Using Git for writing thesis [closed]

I am planning to use Git for writing my thesis with Latex. As Git is specifically designed for software development, would it be feasible for my requirements? If it is a good choice for me, then what special and unique features are available in Git which are ideal for writing a thesis. Also I want to know what precautions I should take before getting into the Git work flow. I am a complete beginner for Git, so what should be my starting point before I get into it.


Solution 1:

There are some technical considerations and best practices. I am going for the second one, specifically for writing your thesis and/or papers. For the technical ones, you can check any git tutorial.

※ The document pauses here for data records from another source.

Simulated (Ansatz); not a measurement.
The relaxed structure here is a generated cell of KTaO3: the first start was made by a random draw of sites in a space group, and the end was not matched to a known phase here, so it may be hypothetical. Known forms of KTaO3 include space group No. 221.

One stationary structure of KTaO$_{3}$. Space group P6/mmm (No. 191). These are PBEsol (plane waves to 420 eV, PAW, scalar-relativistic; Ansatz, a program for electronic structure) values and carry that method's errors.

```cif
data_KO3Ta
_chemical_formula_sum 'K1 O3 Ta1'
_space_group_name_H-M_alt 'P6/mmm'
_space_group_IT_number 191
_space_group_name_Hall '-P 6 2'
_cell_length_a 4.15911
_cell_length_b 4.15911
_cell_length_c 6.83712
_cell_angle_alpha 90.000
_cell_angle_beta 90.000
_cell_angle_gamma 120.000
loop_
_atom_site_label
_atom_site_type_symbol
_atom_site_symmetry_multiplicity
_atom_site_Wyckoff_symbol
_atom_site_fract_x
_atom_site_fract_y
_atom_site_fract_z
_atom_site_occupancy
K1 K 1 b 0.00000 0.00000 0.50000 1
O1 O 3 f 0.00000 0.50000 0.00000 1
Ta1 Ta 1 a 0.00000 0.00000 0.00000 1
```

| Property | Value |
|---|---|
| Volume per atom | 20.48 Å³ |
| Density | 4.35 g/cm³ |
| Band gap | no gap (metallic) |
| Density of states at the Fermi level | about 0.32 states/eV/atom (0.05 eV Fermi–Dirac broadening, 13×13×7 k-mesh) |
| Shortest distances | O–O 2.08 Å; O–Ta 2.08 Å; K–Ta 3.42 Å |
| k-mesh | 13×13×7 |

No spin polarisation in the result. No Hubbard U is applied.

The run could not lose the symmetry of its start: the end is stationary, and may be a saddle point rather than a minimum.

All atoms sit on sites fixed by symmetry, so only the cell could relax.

  1. Define the directory structure for your thesis. You can change it later, and use git for tracking the changes. Having a good structure would make your life easier.

  2. Work with multiple files (use include and/or input in LaTeX). You can split them by chapters or sections. This will make easier to track changes that involve specific parts of your thesis (e.g. git log content/introduction.tex).

  3. Track only the files you are going to touch, not the ones auto-generated. Creating a proper .gitignore file will help you a lot (LaTeX generate plenty of working files).

  4. As in programs, do micro-commits, that is: one commit per idea/feature/fix/activity.

  5. Every time you commit, write meaningful messages (high level) that explains what you were trying to achieve in every change. After a week you might not remember what you tried to accomplish.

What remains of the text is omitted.